The cultivation of peaches began in China as early as 2000 B.C. It continued through the old world and was transported to the America’s where peach cultivation thrived on the east coast.
By the mid-1700s, peaches were so plentiful in the United
States that botanists thought them to be a native fruit. Currently
California, South Carolina, Georgia and New Jersey account for 3/4 of U.S. peach production. New York grows over 2000 acres of
peaches, over a 25% is located in the eastern portion
of the state.
Clingstones vs. Freestones:
There are 2 types of peaches, clingstone and freestone. With clingstone peaches, the flesh “clings” to the "stone" (the pit), making it difficult to separate. As clingstone varieties retain their flavor and texture during processing, they are more suitable to canning and value added products.
The pit of
freestone peaches separates easily from the flesh, making it ideal for fresh
consumption. Freestone peaches are generally larger than clingstones
with a firmer, less juicy texture. While most commonly eaten fresh,
these peaches may also be frozen and dried.

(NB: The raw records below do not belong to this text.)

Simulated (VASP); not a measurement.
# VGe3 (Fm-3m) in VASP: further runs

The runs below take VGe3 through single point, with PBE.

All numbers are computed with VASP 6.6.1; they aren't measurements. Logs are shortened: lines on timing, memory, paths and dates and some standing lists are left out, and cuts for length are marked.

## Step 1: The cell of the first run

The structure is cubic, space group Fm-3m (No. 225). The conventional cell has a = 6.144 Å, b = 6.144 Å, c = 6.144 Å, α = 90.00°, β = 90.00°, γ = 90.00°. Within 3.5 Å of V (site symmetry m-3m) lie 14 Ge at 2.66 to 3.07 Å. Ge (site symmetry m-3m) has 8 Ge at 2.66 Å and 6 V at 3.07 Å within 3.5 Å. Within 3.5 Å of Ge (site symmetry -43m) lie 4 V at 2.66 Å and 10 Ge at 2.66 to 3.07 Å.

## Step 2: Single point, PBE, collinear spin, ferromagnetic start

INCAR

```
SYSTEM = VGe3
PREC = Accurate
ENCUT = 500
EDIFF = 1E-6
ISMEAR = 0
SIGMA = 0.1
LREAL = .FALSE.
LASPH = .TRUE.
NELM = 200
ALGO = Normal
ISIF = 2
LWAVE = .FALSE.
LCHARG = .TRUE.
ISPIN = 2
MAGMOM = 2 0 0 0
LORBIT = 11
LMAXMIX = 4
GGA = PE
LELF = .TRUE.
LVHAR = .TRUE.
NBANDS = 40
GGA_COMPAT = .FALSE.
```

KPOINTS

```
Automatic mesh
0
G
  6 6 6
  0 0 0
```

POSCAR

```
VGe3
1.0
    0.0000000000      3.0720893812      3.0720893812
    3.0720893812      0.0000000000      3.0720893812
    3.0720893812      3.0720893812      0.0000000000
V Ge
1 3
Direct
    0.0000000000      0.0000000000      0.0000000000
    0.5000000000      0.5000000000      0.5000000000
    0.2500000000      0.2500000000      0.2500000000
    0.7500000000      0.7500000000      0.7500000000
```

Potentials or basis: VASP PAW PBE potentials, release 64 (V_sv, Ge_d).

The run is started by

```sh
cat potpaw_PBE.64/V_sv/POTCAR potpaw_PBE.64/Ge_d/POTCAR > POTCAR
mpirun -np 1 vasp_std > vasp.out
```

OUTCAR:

Annual consumption had dropped to 8.8 pounds per person in the last two decades due to the customers' frustration with mealy textures, fruit browning and lack of sweetness. But this frustration has actually helped improve demand for local, NY produced peaches - there is simply nothing like a tree-ripened peach.
Over the last 20 years, Cornell research and extension projects have helped growers increase yields and fruit quality by increasing tree densities and improving labor efficiency. We estimate that profitability of new high density orchards is 100 to 300% greater than the traditional low-density orchards.